BLBG: European Bonds Drop as Stock Gains Sap Demand for Safest Assets
By Agnes Lovasz
Oct. 17 (Bloomberg) -- European bonds dropped as investors shifted money out of the safest assets amid speculation government rescue plans for banks and cash injections by central banks will unfreeze credit markets.
The decline pushed yields on two-year notes up from the lowest level in more than a week as stocks in Asia and Europe rallied and the cost of protecting European corporate bonds from default slipped. Money-market rates eased after central banks pumped in billions of dollars to unclog a global financial gridlock.
Rising stocks are ``bearish for bond markets, as investors move back to risky assets,'' said Jens Peter Soerensen, chief bond analyst in Copenhagen at Danske Bank A/S. ``Equity and credit markets are likely to determine the path of yields today. We expect higher yields and a flatter curve.''
The yield on the German bund, Europe's benchmark government security, rose 2 basis points to 4.09 percent by 8:08 a.m. in London. The price of the 4.25 percent bond due July 2018 fell 0.19, or 1.9 euros per 1,000-euro ($1,348) face amount, to 101.22.
The yield on the two-year note climbed 2 basis points to 2.92 percent. Yields move inversely to bond prices.

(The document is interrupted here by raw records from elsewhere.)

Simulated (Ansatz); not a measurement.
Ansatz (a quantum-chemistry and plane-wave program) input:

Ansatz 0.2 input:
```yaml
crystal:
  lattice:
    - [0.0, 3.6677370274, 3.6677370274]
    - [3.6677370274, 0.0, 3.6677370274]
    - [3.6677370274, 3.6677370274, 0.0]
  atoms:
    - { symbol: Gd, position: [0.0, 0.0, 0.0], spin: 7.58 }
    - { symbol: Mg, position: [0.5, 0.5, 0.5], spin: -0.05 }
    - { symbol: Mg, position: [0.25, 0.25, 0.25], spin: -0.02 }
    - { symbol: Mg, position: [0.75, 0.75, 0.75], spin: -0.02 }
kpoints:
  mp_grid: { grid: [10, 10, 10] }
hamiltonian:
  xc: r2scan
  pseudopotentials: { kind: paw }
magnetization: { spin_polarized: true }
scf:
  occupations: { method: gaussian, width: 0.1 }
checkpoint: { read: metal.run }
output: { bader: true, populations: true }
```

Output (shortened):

The difference in yield between two- and 10-year German notes held near the widest in more than three years on bets a recession will persuade the European Central Bank to lower interest rates. The spread was at 116 basis points, from 117 basis points yesterday and 96 basis points a week ago.
The MSCI Asian index of stocks added 1.4 percent today, and equity markets in Europe opened higher.